On the morning of Feb. 27, 2013, I entered the Supreme Court as part of the NAACP Legal Defense Fund team representing Alabama voters in Shelby County, Ala. v. Holder, a challenge to the Section 5 “preclearance” provision of the Voting Rights Act.
The provision requires states and jurisdictions with some of the worst histories of voting discrimination to submit any changes in voting laws to the U.S. Department of Justice or a federal court for approval (or “preclearance”) to ensure that the changes are free from discrimination before they can be implemented.
The Supreme Court had considered the constitutionality of the Voting Rights Act four times before, and each time upheld the heart of the act. The most recent such challenge had been in 2009. But that didn’t mean that we were expecting an easy time of it.
I’ll never forget the hush that came over the courtroom when Cecilia Marshall, widow of former Supreme Court Justice Thurgood Marshall, and civil rights hero U.S. Rep. John Lewis, D-Ga., entered the courtroom. The fact that they were there to witness the arguments signaled – for anyone who didn’t already get it – the weight of the issue before the court.
Once arguments got underway, the courtroom reacted once again – this time with a shocked gasp – when Justice Antonin Scalia referred to the Voting Rights Act as a “perpetuation of racial entitlement.” To the contrary, the Voting Rights Act is an American entitlement that was paid for through countless sacrifices and deaths untold.
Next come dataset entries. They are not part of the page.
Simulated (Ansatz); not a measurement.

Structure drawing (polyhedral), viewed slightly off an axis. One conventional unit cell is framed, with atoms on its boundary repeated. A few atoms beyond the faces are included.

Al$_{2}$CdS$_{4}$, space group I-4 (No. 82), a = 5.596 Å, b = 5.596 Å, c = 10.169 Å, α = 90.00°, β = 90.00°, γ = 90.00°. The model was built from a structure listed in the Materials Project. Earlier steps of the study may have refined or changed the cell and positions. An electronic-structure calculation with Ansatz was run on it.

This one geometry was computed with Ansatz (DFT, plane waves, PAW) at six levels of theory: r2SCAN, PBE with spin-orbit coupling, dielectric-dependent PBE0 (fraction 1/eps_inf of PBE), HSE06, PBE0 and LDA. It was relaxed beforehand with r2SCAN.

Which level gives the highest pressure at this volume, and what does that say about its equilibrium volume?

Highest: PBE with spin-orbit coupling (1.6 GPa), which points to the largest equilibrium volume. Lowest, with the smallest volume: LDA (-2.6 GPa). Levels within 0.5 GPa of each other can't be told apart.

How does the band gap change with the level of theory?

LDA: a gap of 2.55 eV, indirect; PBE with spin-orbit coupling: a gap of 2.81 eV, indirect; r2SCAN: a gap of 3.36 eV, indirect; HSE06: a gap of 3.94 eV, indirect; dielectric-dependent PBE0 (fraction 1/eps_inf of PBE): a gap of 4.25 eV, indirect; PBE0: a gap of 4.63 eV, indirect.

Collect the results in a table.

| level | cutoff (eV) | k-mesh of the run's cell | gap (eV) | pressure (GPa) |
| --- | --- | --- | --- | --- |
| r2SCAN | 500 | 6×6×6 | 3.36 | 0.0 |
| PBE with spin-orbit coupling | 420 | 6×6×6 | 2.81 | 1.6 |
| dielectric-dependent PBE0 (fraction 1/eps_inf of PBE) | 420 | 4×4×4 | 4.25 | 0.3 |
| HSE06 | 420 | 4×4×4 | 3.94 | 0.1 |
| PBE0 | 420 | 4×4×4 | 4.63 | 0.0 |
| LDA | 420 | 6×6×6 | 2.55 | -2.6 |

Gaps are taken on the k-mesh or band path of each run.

Although we were on the right side of the law and history, it seemed pretty evident that at least some of the justices – and possibly a majority – were not on our side. I try not to dwell too much on June 25, 2013, the day the Supreme Court issued its devastating decision in the Shelby case, striking a core provision of the Voting Rights Act known as “Section 5,” rendering its protections inoperable.